Sharp shares nosedived Friday, after the Taiwanese multinational that owns Foxconn said it would delay its multi-billion-dollar takeover to review new information it had received about the ailing Japanese giant.
Analysts had cheered Hon Hai Precision’s bid for Sharp — the first foreign acquisition of a major Japanese electronics firm — which has teetered on the edge of bankruptcy for years.
But after markets closed Thursday, Hon Hai, the world’s biggest electronics supplier, said it would not ink the deal until it had a chance to digest fresh information Sharp had supplied.
It declined to give details of the documents concerning one of Japan’s best-known companies, a leader in smartphone screen technology.
However, Bloomberg News, citing people familiar with the matter, said it involved potential liabilities topping 300 billion yen ($2.7 billion) that Hon Hai would have to assume in a takeover.
Media earlier reported the value of the buyout could reach 700 billion yen, including Sharp’s debt.
A Taiwan-based Foxconn spokesman declined to comment, as did a Sharp spokeswoman in Tokyo.
Japan’s leading Nikkei business daily said Foxconn had prior knowledge of the possible liabilities, which reportedly could include restructuring costs and layoffs.
It added that Sharp has dispatched executives to a Friday meeting with Hon Hai officials in mainland China, where the Taiwanese company has more than one million employees.
The deal would see Hon Hai take a 65.9 percent stake in Sharp worth 489 billion yen.
Sharp’s shares slumped on Friday, tumbling 11.4 percent to close at 132 yen.
– ‘Contradicting announcements’ –
The takeover had appeared to conclude a years-long courtship of Sharp by Terry Gou, Foxconn’s colourful billionaire owner, which counts iPhone maker Apple among its top clients.
Some analysts were scratching their heads at the last-minute holdup.
“Uncertainties remain for the deal, after the two companies issued contradicting announcements,” said Alberto Moel, an analyst at Sanford C. Bernstein in Hong Kong.
“We maintain our view that Hon Hai is likely overpaying for the transaction given the high execution risks to turn around Sharp’s various business segments.”
Hideki Yasuda, an analyst at the Ace Research Institute in Tokyo, said the deal would likely still go ahead, adding that Japanese accounting rules did not require Sharp to disclose the reported liabilities.
“I suspect that Sharp only communicated that information because it had agreed with the buyout offer and was making other details available on top of what it released under normal disclosure practices,” Yasuda said.
“My sense is that there is no change to the broad outline of the deal. This is only a procedural step.”
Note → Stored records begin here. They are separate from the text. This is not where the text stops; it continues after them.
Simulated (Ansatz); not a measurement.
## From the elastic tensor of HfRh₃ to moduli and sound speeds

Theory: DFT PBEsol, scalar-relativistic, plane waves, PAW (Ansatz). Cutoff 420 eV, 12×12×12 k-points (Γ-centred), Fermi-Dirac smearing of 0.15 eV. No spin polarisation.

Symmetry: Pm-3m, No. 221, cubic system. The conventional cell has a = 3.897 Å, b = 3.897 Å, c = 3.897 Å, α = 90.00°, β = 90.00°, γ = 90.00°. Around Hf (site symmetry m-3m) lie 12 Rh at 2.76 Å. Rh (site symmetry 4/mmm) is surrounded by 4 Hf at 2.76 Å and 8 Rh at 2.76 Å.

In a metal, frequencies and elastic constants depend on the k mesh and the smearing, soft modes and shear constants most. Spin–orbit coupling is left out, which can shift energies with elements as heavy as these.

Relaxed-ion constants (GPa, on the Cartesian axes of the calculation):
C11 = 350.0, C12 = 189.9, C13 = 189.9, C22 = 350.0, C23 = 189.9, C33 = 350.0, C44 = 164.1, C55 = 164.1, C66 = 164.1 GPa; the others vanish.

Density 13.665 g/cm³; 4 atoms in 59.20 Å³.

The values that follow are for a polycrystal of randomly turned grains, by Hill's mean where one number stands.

Sharp had been mulling rival offers from Hon Hai and the public-private Innovation Network Corporation of Japan (INCJ).
Sharp and Hon Hai have worked together for years on large-sized screen technology, including for televisions, and jointly operate a liquid crystal display (LCD) panel plant in Japan.
Still, the Japanese government had reportedly been concerned about Sharp’s key technologies falling into the hands of a foreign firm.
Despite its bleeding balance sheet, the company is still a leader in LCD technology, and the firm remains one of Japan’s best-known corporate brands overseas.
But the century-old company piled up eye-watering losses after the 2008 global financial crisis and has struggled through a restructuring plan that has yet to pull it out of the red.